In accordance with the present invention, it has been found that a change in the internal dimensions of casing 12 (to form step 25) need be only a quarter of an inch or less. Some of the other dimensions, for example, of the embodiment of fluid pump described are: an overall length of approximately 4 inches; an internal surface 27 of approximately one inch in length; an external diameter of 0.75 inches; and a weight of 0.16 pounds. In practice it has been found that a pump of the present invention, fitting the foregoing description, is capable of a pumping speed of 30 cubic centimeters of fluid per second or better into a static pressure head of five pounds per square inch, for example, over a temperature range primarily limited by the temperature characteristics of the passive and pumping fluids. Thus, it has been found that the utilization of the basic concepts herein set forth provide a fluid pump which is capable of operating, independent of any auxiliary valves, pumps and motors, over temperature ranges greatly exceeding those heretofore achieved by the prior art fluid pumps.

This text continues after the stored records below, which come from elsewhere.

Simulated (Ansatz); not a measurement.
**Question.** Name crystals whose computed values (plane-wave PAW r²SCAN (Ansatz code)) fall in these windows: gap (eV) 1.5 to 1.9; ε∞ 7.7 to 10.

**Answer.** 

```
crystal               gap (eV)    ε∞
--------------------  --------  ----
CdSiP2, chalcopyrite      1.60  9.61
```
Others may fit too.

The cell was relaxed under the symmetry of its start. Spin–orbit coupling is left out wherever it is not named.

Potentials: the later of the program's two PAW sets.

Whereas a pumping system has been described, with reference to FIG. 1, employing but one of the fluid pumps of the present invention, a number of fluid pumps of the invention may be connected in parallel or in series to provide a pumping system of even greater efficiency. For example, a pumping system is shown in FIG. 5 which obtains approximately twice the pumping efficiency of the one illustrated in FIG. 1 by connecting in parallel two of the fluid pumps 10 and 10 of the invention. The fluid conduit 29 from the pressure reservoir 40 is coupled to the inlet pipe 14 of the pump 10 through a pipe T-coupling and the check valve 20. Similarly, the fluid conduit 29 is coupled to the inlet pipe 14' of the pump 10' through the coupling 105 and the check valve 20'. The passive fluid is expelled from the pump 10 through the outlet pipe 16, the check valve 30 and a T-coupling 107 to the fluid conduit 31, which is connected to the space suit 50. In like manner, passive fluid is expelled from the pump 10 through the outlet pipe 16, the check valve 30' and the T- coupling 107 to the fluid conduit 31.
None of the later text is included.